Also, what about simpler examples? For example in my scripting engine I've considered making things like this
((StringVariable)arg).Value="foo";
be
ToStringVar(arg).Value="foo";
I really just dislike how inorder to cast a value and instantly get a property from it you must enclose it in double parentheses. I have a feeling the last one is much worse than the first one though
Ignoring for a moment that you may actually need to do this casting - which I personally doubt - if you really just want to "save your fingers", you can use a using statement to shorten the name of your generic types.
At the top of your file, with all the other usings:
using ShorterType = Dictionary<string, Dictionary<int, List<Dictionary<OtherType, ThisIsRidiculous>>>>;
I don't think so. You've also done something nice in that it's a bit easier to read and see what's going on. Glib (in C) provides casting macros for their classes, so this isn't a new concept. Just don't go overkill trying to save your fingers.
In general, I would consider this to be code smell. In most situations where the type of casting you describe is necessary, you could get the same behavior by proper use of interfaces (Java) or virtual inheritance (C++) in addition to generics/templates. It is much safer to leave that responsibility of managing types to the compiler than attempting to manage it yourself.
Without additional context, it is hard to say about the example you have included. There are certainly situations in which the type of casting you describe is unavoidable; but they're the exception rather than the rule. For example, the type of casting (and the associated helper functions/macros) you're describing extremely common-place in generic C libraries.

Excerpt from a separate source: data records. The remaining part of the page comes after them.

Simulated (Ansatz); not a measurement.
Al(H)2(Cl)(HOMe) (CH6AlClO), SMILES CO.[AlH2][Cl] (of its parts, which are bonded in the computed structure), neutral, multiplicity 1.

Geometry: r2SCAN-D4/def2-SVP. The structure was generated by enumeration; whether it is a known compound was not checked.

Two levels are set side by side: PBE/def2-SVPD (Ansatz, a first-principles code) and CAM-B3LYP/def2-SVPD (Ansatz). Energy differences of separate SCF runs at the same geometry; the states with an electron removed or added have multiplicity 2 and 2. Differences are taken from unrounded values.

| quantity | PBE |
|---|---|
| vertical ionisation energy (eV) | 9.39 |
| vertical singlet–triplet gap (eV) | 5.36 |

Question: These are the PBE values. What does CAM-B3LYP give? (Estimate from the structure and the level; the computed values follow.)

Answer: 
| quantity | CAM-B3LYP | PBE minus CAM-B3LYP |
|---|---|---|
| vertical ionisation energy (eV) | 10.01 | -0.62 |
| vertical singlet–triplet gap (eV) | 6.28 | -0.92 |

In which situations I should use LINQ to Objects?
Obviously I can do everything without LINQ. So in which operations LINQ actually helps me to code shorter and/or more readable?
This question triggered by this
I find LINQ to Objects useful all over the place. The problem it solves is pretty general:
You have a collection of some data items
You want another collection, formed from the original collection, but after some sort of transformation or filtering. This might be sorting, projection, applying a predicate, grouping, etc.
That's a situation I come across pretty often. There are an awful lot of areas of programming which basically involve transforming one collection (or stream of data) into another. In those cases the code using LINQ is almost always shorter and more readable. I'd like to point out that LINQ shouldn't be regarded as being synonymous with query expressions - if only a single operator is required, the normal "dot notation" (using extension methods) can often be shorter and more readable.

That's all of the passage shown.